Grimmelshausen (pictured above)/Simplicius does not always wear his classical learning lightly - both are right to be proud of it - but there's plenty of low humour, fart jokes, no-holds-barred stuff about bodily functions. Simplicius isn't only a scholar in disguise; he's also a perfect warrior, though seemingly scrupulous if rather adept at changing sides (another truthfulness about the topsy-turvy nature of those horrible times). The picaresque leads the author and protagonist into self-contradiction, superstition as well as wisdom, brushes with the supernatural which are sometimes silly. But Simplicius is always capable of meditating on how his deeds haven't always matched up to his thoughts, how what seemed like good fortune has led him to ruin.

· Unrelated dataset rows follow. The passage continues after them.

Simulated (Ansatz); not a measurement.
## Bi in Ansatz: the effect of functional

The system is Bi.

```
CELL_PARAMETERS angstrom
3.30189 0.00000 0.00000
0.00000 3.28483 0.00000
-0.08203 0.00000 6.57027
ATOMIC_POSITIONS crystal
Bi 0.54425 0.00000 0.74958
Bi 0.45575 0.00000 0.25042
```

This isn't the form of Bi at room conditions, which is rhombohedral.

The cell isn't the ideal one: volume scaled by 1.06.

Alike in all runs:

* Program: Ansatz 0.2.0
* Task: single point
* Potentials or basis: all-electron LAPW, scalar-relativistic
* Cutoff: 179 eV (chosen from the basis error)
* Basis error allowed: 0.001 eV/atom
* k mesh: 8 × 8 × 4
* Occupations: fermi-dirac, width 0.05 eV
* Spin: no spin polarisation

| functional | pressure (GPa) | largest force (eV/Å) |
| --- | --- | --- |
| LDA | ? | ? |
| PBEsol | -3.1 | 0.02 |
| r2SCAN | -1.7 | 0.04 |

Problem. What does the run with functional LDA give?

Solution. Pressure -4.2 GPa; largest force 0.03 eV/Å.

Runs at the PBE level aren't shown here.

There are a few idylls in amidst the turbulence and horror (above and below, from Callot's engravings of the Thirty Years War's sufferings and miseries), like Simplicius's 'pilgrimage' into Switzerland:

Compared with other parts of Germany [sic], the country seemed as strange as if I had been in Brazil or China. I saw people living and working in peace, the byres were full of cattle, the farmyards swarming with chickens, geese and ducks, the roads safe for travellers and the inns crowded with people enjoying themselves. No one went in fear of enemy attack, of being plundered, of losing goods or chattels, life or limb; everyone lived secure under his own vine or fig tree. In comparison with other German states they lived lives of such pleasure and delight that, even though it seemed fairly rough, the country struck me as an earthly paradise, so that I was forever staring around me. 


War, and the absence of war: the contrasts are as simple as that. Think the European Union today (and remember how, why it came into being - Boris Trump knew it, in his book on Churchill, and seems to have conveniently forgotten). Preaching over. Anyway, Simplicius finally turns his back on the vanity of the world and returns to the kind of retreat in which he grew up, only this time he's the hermit. A classic text, then, way beyond its value as social and historical document.

Sunday, 15 May 2016

Odense: springtime river walk, with tigers




The bars give the game away: the four tigers I saw were mostly lying down or on their backs enjoying a perfect spring day in their enclosure at Odense Zoo - lucky riverside walkers that these were the beasts we got to see for free.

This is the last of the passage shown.